On a daily basis, assistant city attorneys in the Government Affairs, Torts and Employment sections advise the Mayor's Office, City Council and Seattle Police Department in the complex, years-long effort to bring the City into full compliance with the police reform consent decree supervised by U.S. District Judge James Robart. In addition to our attorneys, Police Chief Kathleen O'Toole is aided by the active oversight of federal Monitor Merrick Bobb, the U.S. Department of Justice and the Seattle Community Police Commission. New policies on use of force, crisis intervention, bias-free policing, and stops and detentions have been approved, and officers are being re-trained on constitutional policing standards.
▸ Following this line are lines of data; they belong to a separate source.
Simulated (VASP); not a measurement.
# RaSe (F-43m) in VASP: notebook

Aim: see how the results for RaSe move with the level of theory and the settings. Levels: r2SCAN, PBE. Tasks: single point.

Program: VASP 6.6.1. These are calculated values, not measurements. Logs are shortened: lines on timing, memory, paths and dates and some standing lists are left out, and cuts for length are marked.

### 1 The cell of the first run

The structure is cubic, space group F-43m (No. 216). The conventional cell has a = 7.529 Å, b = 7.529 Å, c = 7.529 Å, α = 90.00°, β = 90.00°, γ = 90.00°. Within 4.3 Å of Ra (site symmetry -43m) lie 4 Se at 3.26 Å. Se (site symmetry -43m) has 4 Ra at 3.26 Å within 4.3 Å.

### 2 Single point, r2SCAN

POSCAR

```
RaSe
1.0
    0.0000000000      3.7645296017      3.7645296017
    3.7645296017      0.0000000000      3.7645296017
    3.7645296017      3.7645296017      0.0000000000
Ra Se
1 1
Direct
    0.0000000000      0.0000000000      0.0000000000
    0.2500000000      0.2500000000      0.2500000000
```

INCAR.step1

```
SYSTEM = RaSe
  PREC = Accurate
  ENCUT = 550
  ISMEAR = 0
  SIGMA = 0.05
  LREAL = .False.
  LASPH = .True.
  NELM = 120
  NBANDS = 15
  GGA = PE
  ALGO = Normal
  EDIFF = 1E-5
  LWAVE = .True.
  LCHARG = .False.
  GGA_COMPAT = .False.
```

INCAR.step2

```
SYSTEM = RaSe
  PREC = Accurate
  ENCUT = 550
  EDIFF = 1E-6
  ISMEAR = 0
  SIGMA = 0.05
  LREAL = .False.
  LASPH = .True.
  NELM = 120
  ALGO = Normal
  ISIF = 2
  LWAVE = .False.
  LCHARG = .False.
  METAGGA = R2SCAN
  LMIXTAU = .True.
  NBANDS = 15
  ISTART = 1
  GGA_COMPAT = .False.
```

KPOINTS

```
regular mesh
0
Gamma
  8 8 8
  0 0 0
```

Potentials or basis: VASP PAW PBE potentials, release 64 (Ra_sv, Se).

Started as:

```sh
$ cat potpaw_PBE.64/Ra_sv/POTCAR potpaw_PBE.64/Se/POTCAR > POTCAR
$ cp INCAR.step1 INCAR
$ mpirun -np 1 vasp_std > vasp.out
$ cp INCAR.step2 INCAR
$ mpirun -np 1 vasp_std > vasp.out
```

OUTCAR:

Ensuring Affordability and Livability

The City Attorney sees the availability of affordable housing as essential to Seattle remaining the vibrant, livable City we all want it to be. Affordable housing means that lower- and middle-class families can enjoy the City's great public spaces and schools; it means that new immigrants and school teachers can mingle on the streets with Amazon techies and Boeing executives. But sustaining affordable housing and making sure that its availability keeps pace with the City's burgeoning growth presents many legal questions.

State statutes, federal and state constitutions and complex land use regulations must all be considered in planning the City's route to affordable housing. The City Attorney's Office has made it a priority to support the Council and the Mayor in finding legally viable ways to meet the City's affordable housing needs.